C1.2 Scan all the Vars in AST and store a name map for them

Consider such a scenario in general cases: A Var is declared first, but its usage is going to be put in META along with some other non-printable node containing it. To print correctly, we have to collect all vars that are going to be put in META, and C1.1 is a special case to handle Vars in Buffer. If in the future we want to put more nodes into META, we have to keep this problem in mind.
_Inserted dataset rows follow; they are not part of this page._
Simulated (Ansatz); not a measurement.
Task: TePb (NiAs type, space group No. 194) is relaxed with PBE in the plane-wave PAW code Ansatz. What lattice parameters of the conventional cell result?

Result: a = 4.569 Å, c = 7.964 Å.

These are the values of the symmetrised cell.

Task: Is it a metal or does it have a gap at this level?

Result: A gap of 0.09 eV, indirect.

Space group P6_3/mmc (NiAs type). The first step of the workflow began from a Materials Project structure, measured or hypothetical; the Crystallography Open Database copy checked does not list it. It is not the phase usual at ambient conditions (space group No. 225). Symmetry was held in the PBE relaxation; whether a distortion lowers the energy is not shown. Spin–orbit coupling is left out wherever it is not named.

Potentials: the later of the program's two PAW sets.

But we can do this more aggressively to totally alleviate this problem, we can just scan all the Vars in AST and store a name map for them into META. Then for all the Var occurances, we can just print a name_hint no matter how we use this Var.

Pros: Simple and works generally. Note that it also works if we don't put the Buffer into META. Cons: Hurts the writability most, since all the declaration of Vars lies in META.

spectrometerHBH commented 4 years ago

I will land a version that avoids using META then.

spectrometerHBH commented 4 years ago

Is GetType always return PrimType or PointerType? Is there an API to convert Type to dtype?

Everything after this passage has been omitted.